Explorations of Self: Black Portraiture from the Cochran Collection, which will run in Hanes Art Gallery until March 28, 2021, showcases 20th century Black American artists and their versatile expressions of self, reflections on history and innovative stylistic techniques. The gallery, accessible from Scales Fine Arts Center, presently displays works by Lorna Simpson, Romare Beardon, Camille Billops and Jim Alexander, among many others.
The works are part of a broader collection owned by Wes and Missy Cochran. In the spring of 2020, students in Professor John Curley’s art history course had the opportunity to engage with the Cochrans, as well as conduct research on Black American artists, their works and the broader political and artistic climates in which they lived. The students were responsible for curating the exhibition, as well as for completing the appropriate planning and research.
Katie Fox / Old Gold & Black
The exhibition itself is rather eclectic. Drawing on a plethora of image-making techniques, Explorations of Self is as multifaceted as one would expect from an exhibition focused on identity and its complex, even contradictory nature. Just as the gallery succeeds in underscoring the diverse means of conveying and exploring identity and concepts of self, it likewise finds success in its broader characterization of identity as impossibly elusive, constantly contested and by all accounts ambiguous. Such is the challenge presented by an exhibition dedicated to identity: what, if anything, can I know of a subjectivity other than my own? To what extent can one express something of themselves, without filtering the self through a variety of mediating elements, such as language, form and aesthetics.

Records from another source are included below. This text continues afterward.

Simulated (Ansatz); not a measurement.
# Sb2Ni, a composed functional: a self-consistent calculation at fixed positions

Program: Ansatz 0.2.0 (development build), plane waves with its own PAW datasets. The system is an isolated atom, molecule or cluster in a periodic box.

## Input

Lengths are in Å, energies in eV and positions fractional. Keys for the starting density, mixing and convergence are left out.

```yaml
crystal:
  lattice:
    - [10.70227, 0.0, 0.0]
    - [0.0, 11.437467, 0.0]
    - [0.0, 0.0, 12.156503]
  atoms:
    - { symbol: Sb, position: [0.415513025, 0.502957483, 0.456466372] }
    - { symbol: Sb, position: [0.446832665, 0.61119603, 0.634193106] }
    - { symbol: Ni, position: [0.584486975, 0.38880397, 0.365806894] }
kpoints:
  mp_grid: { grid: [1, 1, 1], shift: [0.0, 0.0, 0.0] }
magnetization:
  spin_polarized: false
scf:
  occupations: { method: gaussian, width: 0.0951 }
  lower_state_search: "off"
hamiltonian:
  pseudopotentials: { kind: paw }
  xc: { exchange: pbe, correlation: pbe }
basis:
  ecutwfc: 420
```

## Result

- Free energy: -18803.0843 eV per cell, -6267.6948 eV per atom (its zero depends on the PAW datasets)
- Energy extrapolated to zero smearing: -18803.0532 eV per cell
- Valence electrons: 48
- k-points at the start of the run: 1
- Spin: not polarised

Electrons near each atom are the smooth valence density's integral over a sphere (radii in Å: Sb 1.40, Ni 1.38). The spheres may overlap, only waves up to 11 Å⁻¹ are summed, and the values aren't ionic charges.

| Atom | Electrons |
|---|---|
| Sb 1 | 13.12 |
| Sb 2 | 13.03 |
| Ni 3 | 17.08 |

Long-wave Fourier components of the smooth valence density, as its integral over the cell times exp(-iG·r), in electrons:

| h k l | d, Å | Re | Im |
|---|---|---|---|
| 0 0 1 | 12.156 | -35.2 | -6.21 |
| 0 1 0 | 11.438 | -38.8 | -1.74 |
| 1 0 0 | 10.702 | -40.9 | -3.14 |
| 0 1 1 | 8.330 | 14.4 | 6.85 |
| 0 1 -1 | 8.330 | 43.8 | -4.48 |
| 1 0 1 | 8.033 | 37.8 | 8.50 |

Katie Fox / Old Gold & Black
But perhaps this is asking too much. Maybe all I can expect from a gallery visit is a sense — a sense of color and shape, chaos and organization, form and formlessness. There is certainly a sense-experience to be had by visiting Explorations of Self. The works range from eerie (see John Simmons’ “Man With A Pistol”) to ethereal (Richard Mahew’s “Summertime”), and this juxtaposition can be disorienting. If sense is all that is to be gleaned from art, rest assured Explorations of Self will provide.
However, I tend to look for more than sense-experience in art (some would say I’m misguided in doing so). It seems that in removing a work from its social and political context, much is inevitably lost. To commit oneself to a purely sensual experience in an art gallery is to fail to consider art as a form of — frequently radical — political expression. In this light, Explorations of Self is highly political — as political as identity itself. Artists are seen grappling with the histories of colonialism, confluences of race and gender, pursuits of civil and political rights and systems of oppression that permeate the lives and lived experiences of Black and brown American artists.
Camille Billops’ untitled 1992 work (“Mammy’s Little Coal Black Rose”) is one such piece, subverting and intertwining racist and essentializing caricatures of Blackness, such as that of the blackface minstrel. Billops’ painting reflects how imagery and language compliment one another in perpetuating racist narratives.
The Hanes Gallery, located in the Scales Fine Arts Center, is currently host to the Explorations of Self: Black Portraiture from the Corchran Collection exhibit. The exhibit is comprised of works from Black American artists, featuring pieces from Lorna Simpson, Romare Beardon, Camille Billops and Jim Alexander (Katie Fox / Old Gold & Black)
Another work which brings history and identity into conversation is Jim Alexander’s photograph “Stars and Bars.” Alexander’s candid shot of a Black man adorned with a Confederate and American flag in Atlanta, Ga, is visually striking and symbolically primed. When asked by Alexander what the significance of the flags were, the subject reportedly responded, “get these off me.” Resembling an image from Robert Frank’s seminal book The Americans, “Stars and Bars” depicts an overlooked America, a synthesis of past and present and a juxtaposition between the polity and the individual.
Katie Fox / Old Gold & Black
Explorations of Self: Black Portraiture from the Cochran Collection is as all-encompassing as it is narrowly focused — it is appreciative of the diverse ways in which Black artists have sought to portray identity and the Black quotidian, and succeeds in establishing a precise thematic subtext which facilitates a dialogue among the individual pieces. The exhibition is greater than the sum of its parts, a sign that it succeeds as a cohesive aesthetic and dialogic unit.